T-rex buffs take note. The Smithsonian Institution will soon release a scan of a Tyrannosaurus rex skeleton that can be printed in 3D at home. The Smithsonian is among museums around the world that are using 3D scanning and printing to help restore and preserve collections and make art and artifacts more accessible.
In July, the Smithsonian American Art Museum will display 19th century sculptor Hiram Powers' Greek Slave along with a video of how it was 3D scanned. Visitors will be able to download the image and make copies from home on 3D printers. "In a way, it's democratising the collection," said Karen Lemmey, curator of sculpture at the museum in Washington.

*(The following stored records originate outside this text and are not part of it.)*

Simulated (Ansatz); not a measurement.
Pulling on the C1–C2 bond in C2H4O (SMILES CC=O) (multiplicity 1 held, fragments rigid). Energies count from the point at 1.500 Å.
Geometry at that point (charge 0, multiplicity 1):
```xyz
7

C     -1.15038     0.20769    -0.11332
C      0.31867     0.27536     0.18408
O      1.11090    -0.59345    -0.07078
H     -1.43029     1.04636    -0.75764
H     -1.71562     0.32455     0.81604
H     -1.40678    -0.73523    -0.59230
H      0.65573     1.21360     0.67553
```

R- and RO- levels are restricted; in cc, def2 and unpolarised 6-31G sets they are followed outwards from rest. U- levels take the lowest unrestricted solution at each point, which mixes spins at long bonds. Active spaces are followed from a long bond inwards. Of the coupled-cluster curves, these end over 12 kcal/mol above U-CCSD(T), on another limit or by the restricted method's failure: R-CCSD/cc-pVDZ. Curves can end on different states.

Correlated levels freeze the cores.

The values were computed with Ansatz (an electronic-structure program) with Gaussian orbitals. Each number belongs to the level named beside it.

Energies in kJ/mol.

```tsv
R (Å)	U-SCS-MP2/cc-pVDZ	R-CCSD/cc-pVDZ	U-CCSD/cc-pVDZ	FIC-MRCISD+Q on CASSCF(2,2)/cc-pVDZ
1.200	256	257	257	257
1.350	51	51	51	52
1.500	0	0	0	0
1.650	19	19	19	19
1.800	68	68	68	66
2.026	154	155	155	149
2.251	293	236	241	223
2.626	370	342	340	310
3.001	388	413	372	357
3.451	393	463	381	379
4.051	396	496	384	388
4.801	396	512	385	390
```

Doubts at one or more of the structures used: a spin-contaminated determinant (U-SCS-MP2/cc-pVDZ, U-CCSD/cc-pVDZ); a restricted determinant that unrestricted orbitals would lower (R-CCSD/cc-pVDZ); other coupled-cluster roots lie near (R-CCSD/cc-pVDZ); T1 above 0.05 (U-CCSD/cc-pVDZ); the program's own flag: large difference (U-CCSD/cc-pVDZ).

Galleries are using the imaging to collect data on objects that can later be used to construct and print digital three-dimensional models. While less than 1 per cent of all art globally has been scanned, the process is gaining traction, according to scanning software maker Autodesk Inc. And while the quality of replicas is improving, it's not to the degree where there's concern about forgeries, experts agree.
The destruction of art in war-torn regions and vandalism in general may spur even more museums to use 3D imaging. In February, Islamic militants demolished ancient sculptures and artifacts at a museum in the northern Iraqi city of Mosul. Fourteen years ago, the Taliban blew up the Buddhas of Bamiyan, two giant sixth-century statues carved into a cliff in Afghanistan. Even in the Netherlands, bronze sculptures are being stolen from city squares and sold for scrap, said Tonny Beentjes, a member of the conservation faculty at the University of Amsterdam. "3D scanning is a preventative measure," Beentjes said. "If we take a record now, at least we have something to go back to."
So far, the technology isn't stirring anxiety about misuse in the art world. "It would be much easier to fake money than to fake art," said Adam Lowe, founder of digital art preservation company Factum Arte. "It's much more difficult to fake a painting with 3D printing technology than to do it by hand" with a paintbrush, he said.
While non-experts might be hoodwinked by a fake, anyone with knowledge of oil painting would quickly know the difference, said Tim Zaman, a researcher at Delft University of Technology, who with Canon Inc. subsidiary Oce has created copies of paintings by van Gogh and Rembrandt. 3D-printed paintings lack the opacity and reflection of oils, which are covered with lacquer, Zaman said. Sculpture copies might have different colours and textures than the original because of the limited materials available for printers.
Imaging has opened a world of possibilities for restorers. Beentjes, at the University of Amsterdam, used a scan to rebuild a leg on a vandalised Rodin sculpture. He also fixed a Roman mask missing a left cheek and ear by scanning the right side of the face and mirror-imaging it. Factum Arte, based in Madrid, is using 3D scanning techniques to recreate an altarpiece from Bologna, Italy. It was divided and sold in the 1700s, and its 16 painted panels are now at nine different museums in Europe and the US. "We are gradually recording all of them to be able to reconstruct the altarpiece," said Lowe, whose team also built a replica of Tutankhamun's tomb that opened to the public last year in Luxor, Egypt.
San Diego-based artist Cosmo Wenman scanned the armless Venus de Milo, a star attraction at the Louvre in Paris, and is in the process of 3D printing a replica - with appendages attached - for a client.